However, the foil bearings have reliability issues that come from dry rubbing during
start-up/shutdown and limited heat dissipation capability. Regardless of lubricating
media, the hydrodynamic pressure generated provides only load support but no
dissipation of parasitic energy generated by viscous drag and the heat conducted from
other parts of the machine through the rotor.
The present study is a continuation of the work on hybrid air foil bearings
(HAFB) developed by Kim and Park, where they present a new concept of air foil
bearing combining hydrodynamic air foil bearing with hydrostatic lift. Their
experimental studies show that HAFB has superior performance compared to its
hydrodynamic counterpart in load capacity and cooling performance.
In this article, the bearing stiffness and damping coefficients of HAFB are calculated
using a linear perturbation method developed for HAFB. The study focuses on circular
HAFB with a single continuous top foil supported by bump foil. The research also includes a parametric study which outlines the dependence of the stiffness and damping
coefficients on various design parameters like supply pressure ( P s ), feed parameter ( Г s ),
excitation frequency (v), and bearing number (Λ).

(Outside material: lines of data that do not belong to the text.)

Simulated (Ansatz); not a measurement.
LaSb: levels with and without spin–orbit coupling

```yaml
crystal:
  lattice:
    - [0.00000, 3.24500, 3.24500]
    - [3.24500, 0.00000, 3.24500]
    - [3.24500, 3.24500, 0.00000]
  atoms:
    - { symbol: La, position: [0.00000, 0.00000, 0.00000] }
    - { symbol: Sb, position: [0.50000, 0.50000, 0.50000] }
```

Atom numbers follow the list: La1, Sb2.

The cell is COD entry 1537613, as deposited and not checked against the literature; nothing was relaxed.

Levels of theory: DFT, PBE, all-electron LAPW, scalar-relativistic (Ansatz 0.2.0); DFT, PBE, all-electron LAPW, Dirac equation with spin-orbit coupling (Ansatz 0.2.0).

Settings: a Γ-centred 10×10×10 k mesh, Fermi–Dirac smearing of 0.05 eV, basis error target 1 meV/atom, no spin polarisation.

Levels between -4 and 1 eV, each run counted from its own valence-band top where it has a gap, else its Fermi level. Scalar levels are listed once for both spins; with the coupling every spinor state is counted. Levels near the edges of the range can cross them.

Furthermore the present research also includes experimental investigation of
HAFB with bump foil as compliant structure. In the first phase of the experimental
research a high speed test facility was designed and fabricated. The facility has the
capability of running up to 90,000 RPM and has an electric motor drive. This article
gives detailed description of this test rig and also includes data acquired during the
commissioning phase of the test rig. The test rig was then used to measure the load
capacity of HAFB.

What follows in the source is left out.